Column-wise operations in the tidyverse

R
tidyverse
loops
R-SIG
R-SIG 08.04.2024
Published

April 8, 2024

1

library(tidyverse)

athletes <- readRDS(file = here::here(  "raw_data", "athletes.rds"))

Column-wise operations with across()

Instead of looping over columns with a for-loop, we can also use across() in combination with other tidyverse functions.

mutate_...()

The functions mutate_all(), mutate_at(), and mutate_if() do the same, but are superseded. This means they still work, but the tidyverse team recommends to use across() instead.
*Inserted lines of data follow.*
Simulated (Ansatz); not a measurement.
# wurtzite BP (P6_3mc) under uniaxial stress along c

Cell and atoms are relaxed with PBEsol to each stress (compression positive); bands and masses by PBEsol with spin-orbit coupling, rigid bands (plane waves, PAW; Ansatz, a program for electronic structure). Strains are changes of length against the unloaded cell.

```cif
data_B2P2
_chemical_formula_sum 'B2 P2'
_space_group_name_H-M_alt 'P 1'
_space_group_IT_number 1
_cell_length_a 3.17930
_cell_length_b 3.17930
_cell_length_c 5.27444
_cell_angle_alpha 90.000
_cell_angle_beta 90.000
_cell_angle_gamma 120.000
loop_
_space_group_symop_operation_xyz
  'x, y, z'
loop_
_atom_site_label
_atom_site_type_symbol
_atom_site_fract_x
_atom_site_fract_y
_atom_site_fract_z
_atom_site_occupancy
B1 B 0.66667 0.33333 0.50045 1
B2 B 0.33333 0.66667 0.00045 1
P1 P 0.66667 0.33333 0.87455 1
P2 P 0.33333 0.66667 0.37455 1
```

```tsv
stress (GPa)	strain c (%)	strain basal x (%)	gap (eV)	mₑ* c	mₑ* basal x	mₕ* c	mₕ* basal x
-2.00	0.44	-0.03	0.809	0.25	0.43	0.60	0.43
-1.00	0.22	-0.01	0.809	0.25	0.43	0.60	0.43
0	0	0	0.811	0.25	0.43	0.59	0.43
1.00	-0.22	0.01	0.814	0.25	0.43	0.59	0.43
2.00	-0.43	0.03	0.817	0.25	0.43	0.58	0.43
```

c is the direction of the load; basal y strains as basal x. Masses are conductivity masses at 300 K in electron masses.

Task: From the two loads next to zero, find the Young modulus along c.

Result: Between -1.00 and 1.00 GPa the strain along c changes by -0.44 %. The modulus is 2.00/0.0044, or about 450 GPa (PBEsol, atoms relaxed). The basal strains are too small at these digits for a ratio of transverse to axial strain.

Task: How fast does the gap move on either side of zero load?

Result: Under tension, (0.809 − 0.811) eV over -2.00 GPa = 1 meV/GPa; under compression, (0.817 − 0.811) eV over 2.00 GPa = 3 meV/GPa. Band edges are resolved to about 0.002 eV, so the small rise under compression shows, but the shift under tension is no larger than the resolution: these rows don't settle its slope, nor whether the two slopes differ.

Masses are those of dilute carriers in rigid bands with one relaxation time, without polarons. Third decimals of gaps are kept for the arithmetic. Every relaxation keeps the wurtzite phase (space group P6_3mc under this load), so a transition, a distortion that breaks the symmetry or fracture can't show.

Across can take column names and a function that should be applied to the selected columns:

## Here we transform the Height and Weight columns to the type character:
athletes %>%
  mutate(across(c(Height, Weight), as.character)) %>%
  str
'data.frame':   270767 obs. of  16 variables:
 $ NOC   : chr  "AFG" "AFG" "AFG" "AFG" ...
 $ ID    : int  132181 87371 44977 502 109153 29626 1076 121376 80210 87374 ...
 $ Name  : chr  "Najam Yahya" "Ahmad Jahan Nuristani" "Mohammad Halilula" "Ahmad Shah Abouwi" ...
 $ Sex   : chr  "M" "M" "M" "M" ...
 $ Age   : int  NA NA 28 NA 24 28 28 NA NA NA ...
 $ Height: chr  NA NA "163" NA ...
 $ Weight: chr  NA NA "57" NA ...
 $ Team  : chr  "Afghanistan" "Afghanistan" "Afghanistan" "Afghanistan" ...
 $ Games : chr  "1956 Summer" "1948 Summer" "1980 Summer" "1956 Summer" ...
 $ Year  : int  1956 1948 1980 1956 1964 1960 1936 1956 1972 1956 ...
 $ Season: chr  "Summer" "Summer" "Summer" "Summer" ...
 $ City  : chr  "Melbourne" "London" "Moskva" "Melbourne" ...
 $ Sport : chr  "Hockey" "Hockey" "Wrestling" "Hockey" ...
 $ Event : chr  "Hockey Men's Hockey" "Hockey Men's Hockey" "Wrestling Men's Bantamweight, Freestyle" "Hockey Men's Hockey" ...
 $ Medal : chr  NA NA NA NA ...
 $ Region: chr  "Afghanistan" "Afghanistan" "Afghanistan" "Afghanistan" ...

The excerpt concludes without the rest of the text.